MUA’s need to eat or we tend to get ‘hangry’ (like when you’re so hungry you get angry).
Obviously everybody needs to eat, but with potential clients haggling for the lowest price and in struggling economies, for many creatives, getting paid enough to live is a problem.
I’ve had some personal experiences where it has been incredibly difficult to get paid from clients. One time a colleague and I had to awkwardly wait around for some time at the end of a job, repeatedly asking various members of a wedding party, who all had their makeup beautifully done by us, “Who do we see for payment?”, with my voice slightly rising in tone each time I had to ask again… I knew if I made it awkward enough for them, eventually somebody would pay us. My colleague later thanked me, she said she would have been too embarrassed to do that on her own and unfortunately I can almost bet that our client was hoping that would be the case. 👎
There have been many occasions where clients have wanted makeup trials for free or because I love my job, there is often an expectation that I’ll do it for free, or for less.
It’s just wrong!
Fair pay for artists is a constant struggle, with creatives often told that they’re receiving payment through recognition, exposure and experience, but those three things don’t pay the bills. In Australia the social security system doesn’t even recognise being an artist of any kind as a job!https://visualarts.net.au/advocacy/campaigns/artists-fees/
More than ever clients are driven by the $$bottom line and feel it’s ok to haggle on price for services. While cosmetics is a boom industry, in my experience the cost of makeup services has largely plateaued in the last 6 years.
Some Mua’s are afraid to set higher fees mainly because they’re competing with masses of unqualified folk who offer beauty, hair and makeup services for cheap.
I’ve known many qualified Mua’s trying to compete by advertising services for as little as $40AU – using today’s exchange rate that’s $29.63 USD, or $22.63 Pounds, or $25.39 Euro. 😱
$40 an hour might seem ok if you don’t have all of the expenses that go with working for yourself, like your makeup kit, transport, websites, advertising, consumables, equipment and tools, a studio or shop front..
This lowest possible price is what some clients expect me to work for and it’s not just me, for 1000’s who take this career seriously and have to earn a living from it (you know like eat, afford housing, save up superannuation etc.) clients believe that this lowest possible price is fair pay.

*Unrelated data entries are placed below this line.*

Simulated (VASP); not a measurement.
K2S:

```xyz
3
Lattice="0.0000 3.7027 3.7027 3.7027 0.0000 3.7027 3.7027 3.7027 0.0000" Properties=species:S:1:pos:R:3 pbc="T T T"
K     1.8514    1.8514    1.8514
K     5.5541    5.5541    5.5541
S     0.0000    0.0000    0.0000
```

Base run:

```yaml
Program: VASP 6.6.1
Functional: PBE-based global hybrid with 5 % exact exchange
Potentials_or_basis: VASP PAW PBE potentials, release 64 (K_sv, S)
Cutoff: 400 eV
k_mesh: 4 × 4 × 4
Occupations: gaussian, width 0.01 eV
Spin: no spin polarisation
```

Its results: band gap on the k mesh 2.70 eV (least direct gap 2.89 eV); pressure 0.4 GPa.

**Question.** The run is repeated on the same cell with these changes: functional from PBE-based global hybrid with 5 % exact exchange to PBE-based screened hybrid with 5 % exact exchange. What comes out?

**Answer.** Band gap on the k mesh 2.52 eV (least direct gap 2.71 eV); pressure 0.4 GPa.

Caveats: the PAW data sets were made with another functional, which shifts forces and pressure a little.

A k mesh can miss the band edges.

Some clients argue ‘but your services aren’t redeemable on products’ (like they are in department stores) – yeah that’s right, what’s in my kit is my choice selection of makeup products, which I have sought out, trialled and purchased especially from a hundred or more different brands, to use especially on my clients. My products aren’t supplied for free by an employer.
To put it into perspective, if you purchased every individual product which I’d use for a standard makeup on a client, you’d need to spend between $800-$900, that’s not including any brushes or tools.
Most importantly it’s not just the products or the tools (which anybody could purchase) that’s worth paying for, but it’s how an artist puts it all together with their understanding of colour, balancing features, skin, artistic style, technique and product knowledge – it’s the artist that’s worth paying for.